The Gold DA is my favorite design.
The gold DA is remarkable.



I do have to put my pennies together to get a gold to try out and if I like it, buy it! But I will not try a converter or any piece of gear unless I know I can afford it, or that it's within my budget. It's not fair to the company or the designer. Or at least I'd be open about it to the company that I could not buy the piece now but I would be seriously interested in auditioning it if they did not mind. (Many companies rightly shy over that one, as they have a hard time keeping demos in stock as it is)

Here's a question for Dan:

Years ago, I found that the very first 1 bit D/A designs seemed to lack something in "punch" or apparent dynamic range. I reached the conclusion that a multibit D/A (such as in my Ultra Analog custom-built DAC) inevitably sounds better. The single bit DACs are more susceptible to interface jitter than multibit. This may have something to do with my initial reactions to single bit, and I also felt that the designers getting into the topology had to learn about the sources of noise and contamination within the 1 bit system that could reduce dynamic range.

Then, as the designs got better, I finally felt after a few years that the sonic performance, particularly the dynamics of 1 bit designs began to equal and exceed even my favorite multibits.

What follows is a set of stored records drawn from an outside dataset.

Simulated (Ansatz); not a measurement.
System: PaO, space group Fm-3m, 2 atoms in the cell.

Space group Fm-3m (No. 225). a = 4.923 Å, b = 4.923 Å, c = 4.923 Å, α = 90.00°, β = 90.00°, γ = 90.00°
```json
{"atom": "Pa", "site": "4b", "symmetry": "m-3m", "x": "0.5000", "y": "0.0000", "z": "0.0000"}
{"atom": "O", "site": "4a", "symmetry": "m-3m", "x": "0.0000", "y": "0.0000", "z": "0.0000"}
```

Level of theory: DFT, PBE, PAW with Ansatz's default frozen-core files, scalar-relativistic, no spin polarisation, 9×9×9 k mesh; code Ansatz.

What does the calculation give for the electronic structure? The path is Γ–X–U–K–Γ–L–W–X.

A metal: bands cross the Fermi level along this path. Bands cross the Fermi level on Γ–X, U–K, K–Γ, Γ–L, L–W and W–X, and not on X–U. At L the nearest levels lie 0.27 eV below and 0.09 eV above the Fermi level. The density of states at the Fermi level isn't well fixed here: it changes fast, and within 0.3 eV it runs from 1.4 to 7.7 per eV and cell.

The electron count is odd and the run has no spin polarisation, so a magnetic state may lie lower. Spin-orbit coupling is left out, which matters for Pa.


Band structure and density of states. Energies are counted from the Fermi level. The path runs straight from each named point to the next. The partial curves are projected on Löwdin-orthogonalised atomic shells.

Now, back to the Lavry Gold. Is this a 1 bit design or a multibit (ladder) design or some sort of a "hybrid" like the DCS with its 5-bit "ring DAC" approach? I wonder if the reason that so many of my colleagues think the Lavry Gold sounds better is because it reproduces dynamics (has apparent dynamic range) better than its competition. If so, why, and how? Is there anything in the measurements that may indicate this?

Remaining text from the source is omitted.